My dear Mom bought me a turtleneck for Christmas, God bless her heart. When I opened it, I gave her a questioning eye (I cock my eyebrow). She said: "Oh you like turtlenecks! And it will keep your neck warm."
It's true. Turtlenecks make your neck all toasty. But I've always been on the Mitch Hedberg line of thinking: "Wearing a turtleneck is like being strangled by a really weak guy, all day. Wearing a backpack and a turtleneck is like a weak midget trying to bring you down."
I hate turtlenecks. For some reason, my Mom forgot how many times we fought when she tried to make me wear one. Which makes me wonder, why the hell did she want me to wear a turtleneck anyway? Was she trying to get me to become a spy? A poet? A future S&M weirdo? Some dick who wears turtlenecks?
I practiced Brazilian Jiu Jitsu for years, so I'm used to being choked, strangled and garroted. Therefore, I should be able to handle a tight-collared shirt. Anyway, since it's a month after Christmas, I thought I'd try it on. Maybe I wouldn't hate turtlenecks any more. Maybe they'll be my new look. Maybe I'll buy a beret and put my NYU English degree to work by writing poems.
(This is how you use your B.A. from NYU)
I thought I'd write about it, and take a few photos for my loving fans. I own one of those supertechnological cameras with a ten-second timer on it. So you can take a photo of yourself without reaching your arm really far out.

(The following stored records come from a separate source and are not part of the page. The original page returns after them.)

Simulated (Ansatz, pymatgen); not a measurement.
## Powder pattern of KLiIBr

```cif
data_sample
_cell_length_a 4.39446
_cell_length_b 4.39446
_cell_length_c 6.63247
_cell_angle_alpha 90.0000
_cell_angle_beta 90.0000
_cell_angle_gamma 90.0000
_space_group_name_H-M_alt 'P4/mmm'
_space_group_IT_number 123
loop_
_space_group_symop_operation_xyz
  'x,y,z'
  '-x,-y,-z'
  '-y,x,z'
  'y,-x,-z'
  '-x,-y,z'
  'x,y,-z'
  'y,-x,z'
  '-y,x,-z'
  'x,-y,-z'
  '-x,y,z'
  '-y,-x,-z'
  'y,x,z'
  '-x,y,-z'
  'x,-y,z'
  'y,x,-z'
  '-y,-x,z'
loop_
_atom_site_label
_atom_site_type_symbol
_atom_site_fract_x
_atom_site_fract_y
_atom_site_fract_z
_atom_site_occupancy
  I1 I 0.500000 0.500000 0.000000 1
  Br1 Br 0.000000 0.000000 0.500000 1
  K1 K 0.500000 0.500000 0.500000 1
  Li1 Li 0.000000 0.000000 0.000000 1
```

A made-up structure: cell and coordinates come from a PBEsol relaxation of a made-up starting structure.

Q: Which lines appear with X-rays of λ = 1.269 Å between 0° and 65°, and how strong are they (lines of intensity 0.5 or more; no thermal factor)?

As you can see from the first photo, I couldn't make it the whole ten seconds without pulling the fucking turtleneck off.
And here is the second pic, where I "grinned" and beared it for about ten seconds. I found that if I set the timer and then put the shirt on, I could make it the ten seconds. But that's about it.
So, if anybody wants a brand new turtleneck, worn for about nineteen seconds, give me a ring.